Carbon nanotubes (CNT) are an important new class of technological materials that have numerous novel and useful properties. Most carbon nanotube synthesis techniques require the introduction of metal catalyst in the form of gas particulates or as a solid support. However, the main problem of using metal nanoparticles for CNT’s growth is presence of impurities and thus usually requires further CNT purification which normally introduces unavoidable defects along the tubes and the pentagonal structure at the tube ends.
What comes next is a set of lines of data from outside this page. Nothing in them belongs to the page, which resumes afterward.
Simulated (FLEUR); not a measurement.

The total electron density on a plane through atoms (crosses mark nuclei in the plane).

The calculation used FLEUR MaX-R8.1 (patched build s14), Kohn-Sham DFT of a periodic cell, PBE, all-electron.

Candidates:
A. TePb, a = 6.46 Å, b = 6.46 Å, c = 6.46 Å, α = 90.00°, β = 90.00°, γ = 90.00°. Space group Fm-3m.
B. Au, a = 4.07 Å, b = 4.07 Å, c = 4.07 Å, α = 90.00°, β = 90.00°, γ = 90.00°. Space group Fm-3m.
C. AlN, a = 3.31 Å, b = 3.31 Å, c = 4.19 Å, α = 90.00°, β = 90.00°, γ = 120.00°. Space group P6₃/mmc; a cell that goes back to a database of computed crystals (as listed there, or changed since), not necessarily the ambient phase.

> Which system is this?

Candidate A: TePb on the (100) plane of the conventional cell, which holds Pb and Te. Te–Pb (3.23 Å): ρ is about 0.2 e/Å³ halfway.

To date the successful synthesis of metal-catalyst-free carbon nanotubes on Si/SiO2 substrates has only been achieved by using higher temperature (over 800 ºC) CVD methods. However, since almost all exiting developed electronics devices have electrical interconnections, almost of which are formed of aluminium having a melting point of 660 ºC, it is very important to develop the method of low temperature CVD synthesis of metal-catalyst-free CNTs.
In our research we demonstrate successful growth of CNTs at 500 ºC without high temperature pre-treatment. It was found that the chemical pre-treatment of the Si-substrate in liquid ethanol is critical for defect generation on a Si/SO2 surface which were found to be responsible for carbon precipitation and formation of the metal-catalyst-free CNTs. The role of separating ethanol vapour pyrolysis from the CNT formation in the two-zone CVD and the role of ethanol pre-treatment of the Si/SO2 surface are discussed.